[PATCH v4 net-next 11/14] tcp: allow ECN bits in TOS/traffic class

[Date Prev][Date Next][Thread Prev][Thread Next][Date Index][Thread Index]

 



From: Ilpo Järvinen <ij@xxxxxxxxxx>

AccECN connection's last ACK cannot retain ECT(1) as the bits
are always cleared causing the packet to switch into another
service queue.

This effectively adds a finer-grained filtering for ECN bits
so that acceptable TW ACKs can retain the bits.

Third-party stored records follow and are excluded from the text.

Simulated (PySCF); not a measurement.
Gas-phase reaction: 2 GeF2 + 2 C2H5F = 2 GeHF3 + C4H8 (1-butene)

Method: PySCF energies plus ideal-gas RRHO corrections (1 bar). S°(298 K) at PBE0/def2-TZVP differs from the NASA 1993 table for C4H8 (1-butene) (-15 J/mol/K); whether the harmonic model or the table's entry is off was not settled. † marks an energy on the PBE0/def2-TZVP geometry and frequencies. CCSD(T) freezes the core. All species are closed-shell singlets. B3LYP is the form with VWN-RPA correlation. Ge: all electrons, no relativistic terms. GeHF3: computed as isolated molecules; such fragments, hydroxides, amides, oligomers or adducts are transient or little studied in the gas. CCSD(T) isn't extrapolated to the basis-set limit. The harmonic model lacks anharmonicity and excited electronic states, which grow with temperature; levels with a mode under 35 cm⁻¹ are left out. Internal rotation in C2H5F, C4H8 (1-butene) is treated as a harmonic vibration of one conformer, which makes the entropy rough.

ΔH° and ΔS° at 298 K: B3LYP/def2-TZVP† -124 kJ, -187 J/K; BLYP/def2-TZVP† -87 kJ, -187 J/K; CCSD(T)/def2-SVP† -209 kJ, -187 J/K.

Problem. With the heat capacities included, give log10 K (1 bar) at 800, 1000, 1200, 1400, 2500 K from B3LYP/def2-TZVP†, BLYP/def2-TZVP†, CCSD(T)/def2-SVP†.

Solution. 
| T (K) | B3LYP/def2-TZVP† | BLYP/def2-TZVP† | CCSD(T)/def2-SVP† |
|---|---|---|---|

Signed-off-by: Ilpo Järvinen <ij@xxxxxxxxxx>
Signed-off-by: Chia-Yu Chang <chia-yu.chang@xxxxxxxxxxxxxxxxxxx>
---
 include/net/tcp.h        |  3 ++-
 net/ipv4/ip_output.c     |  3 +--
 net/ipv4/tcp_ipv4.c      | 23 +++++++++++++++++------
 net/ipv4/tcp_minisocks.c |  2 +-
 net/ipv6/tcp_ipv6.c      | 24 +++++++++++++++++-------
 5 files changed, 38 insertions(+), 17 deletions(-)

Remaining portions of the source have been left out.